Mitt Romney, who has built his political brand partly on his record as a master money maker, is showing similar strength as a campaign fundraiser with new figures showing him opening a daunting cash advantage over President Barack Obama.
Latest disclosure filings by the competing camps in this year's presidential race show that as of the end of July, Governor Romney and the Republican National Committee had $186m (£118m) in the bank compared to a more modest $124m for the Obama campaign and the Democrats.
Accurately assessing the cash battle is difficult, however, because it is not just the finances of the campaigns that have to be considered but also the towering sums being spent by outside organisations on their behalves, notably the so-called super PACs as well as other tax-exempt groups. Put those into the mix and the Republican edge looks even larger. Mr Obama's reserves are lower also by virtue of heavy spending in recent weeks to pay for expansive groundwork operations notably in the 20-odd battleground states that will decide the election and for intensive television advertising.

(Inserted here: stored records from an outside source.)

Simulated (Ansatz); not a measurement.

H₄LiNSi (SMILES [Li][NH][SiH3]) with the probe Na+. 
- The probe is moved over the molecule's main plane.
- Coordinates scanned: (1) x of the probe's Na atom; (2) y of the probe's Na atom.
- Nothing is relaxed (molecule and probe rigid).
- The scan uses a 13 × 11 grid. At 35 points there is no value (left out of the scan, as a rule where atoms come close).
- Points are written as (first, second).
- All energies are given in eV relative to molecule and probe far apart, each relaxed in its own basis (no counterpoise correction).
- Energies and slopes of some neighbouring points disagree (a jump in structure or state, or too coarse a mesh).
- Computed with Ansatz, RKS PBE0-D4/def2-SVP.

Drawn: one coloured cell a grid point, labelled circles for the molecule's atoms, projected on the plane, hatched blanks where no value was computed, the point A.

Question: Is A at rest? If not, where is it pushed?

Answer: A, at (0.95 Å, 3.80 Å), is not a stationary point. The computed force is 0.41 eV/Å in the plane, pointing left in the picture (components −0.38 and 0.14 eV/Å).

One worrying sign for the incumbent: the Democrats and the Obama campaign spent $91m in July while raising only $75m. Mr Romney remains behind Mr Obama in most swing-state polling, if only by fairly small margins, but his fund-raising heft will be an important consolation as he heads to Tampa for next week's Republican Convention. It will also be a source of unfamiliar anxiety for Mr Obama who, in 2008, left his convention with an enormous cash advantage over his then rival, John McCain.
"Governor Romney will have the resources needed to run a vigorous fall campaign and force the President to compete in states he never thought he'd need to defend," campaign spokesman Ryan Williams told Politico.